Rambam, Hilchot Shechita 4.7:
If we see a Jew from afar that slaughtered an animal and then left, but we don’t know if he knows the laws or does not , it is permissible to eat the slaughtered meat. Similarly, if one tells his messenger to slaughter for him an animal, and he later finds this slaughtered animal, but does not know if his messenger slaughtered it or someone else, it is permissible to eat. Because most people who perform שחיטה are considered to be the experts.

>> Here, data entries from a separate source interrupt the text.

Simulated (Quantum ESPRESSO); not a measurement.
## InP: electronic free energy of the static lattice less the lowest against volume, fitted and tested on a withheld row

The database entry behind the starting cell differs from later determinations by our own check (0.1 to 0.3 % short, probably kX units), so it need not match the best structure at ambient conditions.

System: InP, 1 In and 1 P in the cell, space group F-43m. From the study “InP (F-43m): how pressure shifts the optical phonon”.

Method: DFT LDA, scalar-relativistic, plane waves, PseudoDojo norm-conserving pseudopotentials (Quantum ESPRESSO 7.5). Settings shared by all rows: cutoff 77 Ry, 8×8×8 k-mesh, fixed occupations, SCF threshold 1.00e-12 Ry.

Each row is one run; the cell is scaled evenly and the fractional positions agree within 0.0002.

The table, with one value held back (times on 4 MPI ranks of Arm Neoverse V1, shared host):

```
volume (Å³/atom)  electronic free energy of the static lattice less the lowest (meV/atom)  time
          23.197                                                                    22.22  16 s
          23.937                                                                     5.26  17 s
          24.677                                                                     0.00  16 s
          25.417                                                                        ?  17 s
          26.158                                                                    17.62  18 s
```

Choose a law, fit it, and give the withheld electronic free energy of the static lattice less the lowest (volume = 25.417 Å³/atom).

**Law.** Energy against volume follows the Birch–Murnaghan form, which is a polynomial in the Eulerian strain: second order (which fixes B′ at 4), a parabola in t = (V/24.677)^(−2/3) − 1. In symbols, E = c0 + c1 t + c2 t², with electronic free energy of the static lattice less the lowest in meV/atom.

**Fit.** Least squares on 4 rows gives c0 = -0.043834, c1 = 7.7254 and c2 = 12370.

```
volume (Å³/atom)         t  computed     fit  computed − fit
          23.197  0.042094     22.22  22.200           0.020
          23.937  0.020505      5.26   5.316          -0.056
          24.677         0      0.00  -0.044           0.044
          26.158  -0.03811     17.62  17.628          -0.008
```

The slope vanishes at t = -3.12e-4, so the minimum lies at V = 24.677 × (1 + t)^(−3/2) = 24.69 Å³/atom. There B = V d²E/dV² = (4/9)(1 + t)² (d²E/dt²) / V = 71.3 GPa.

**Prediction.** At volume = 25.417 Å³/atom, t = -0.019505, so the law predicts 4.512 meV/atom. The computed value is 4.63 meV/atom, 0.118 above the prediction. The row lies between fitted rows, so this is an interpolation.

הֲרֵי שֶׁרָאִינוּ יִשְׂרְאֵלִי מֵרָחוֹק שֶׁשָּׁחַט וְהָלַךְ לוֹ וְלֹא יָדַעְנוּ אִם יוֹדֵעַ אִם אֵינוֹ יוֹדֵעַ הֲרֵי זוֹ מֻתֶּרֶת. וְכֵן הָאוֹמֵר לִשְׁלוּחוֹ צֵא וּשְׁחֹט לִי וּמָצָא הַבְּהֵמָה שְׁחוּטָה וְאֵין יָדוּעַ אִם שְׁלוּחוֹ שְׁחָטָהּ אוֹ אַחֵר הֲרֵי זוֹ מֻתֶּרֶת. שֶׁרֹב הַמְּצוּיִין אֵצֶל שְׁחִיטָה מֻמְחִין הֵן:
Most people who perform שחיטה are considered to be the real-deal.
רוב מצויין אצל שחיטה מומחין הן
Also, earlier on 12a, Rambam’s foundation:
א''ר נחמן אמר רב ראה אחד ששחט אם ראהו מתחלה ועד סוף מותר לאכול משחיטתו ואם לאו אסור לאכול משחיטתו היכי דמי אי דידע דגמיר למה לי ראה ואי דידע דלא גמיר פשיטא ואלא דלא ידע אי גמיר אי לא גמיר
Says Rabbi Nachman: Says Rav. If one saw another that slaughtered [an animal], if he saw his slaughter from the beginning until the end, he is permitted to eat the slaughtered [meat]. But if he did not [see from the beginning until the end], he cannot eat it. What do you mean? If he knows the slaughterer is familiar with all the laws, what is the different if he saw him or not? And if he knows that he is not familiar with all the laws, obviously he can eat from it, [because he can see that he slaughter correctly]! So, this case must be referring to when the one watching the slaughterer is unsure if he knows the laws or does not.
The case you’re describing should fit into the above categories. If not, that may be basis to stay away. Nowadays people in this field will probably have such documentation of a completed training or the like. If he seems to be doing all the Jew-stuff he is probably a Jew.
If he turns out to be a reformed convert, which seems to imply that he is not a convert at all, then it was simply a non-Jew who slaughtered an animal (even according to Jewish law) and it is forbidden for a Jew to eat (Rambam, Hilchot Shechita 4.11).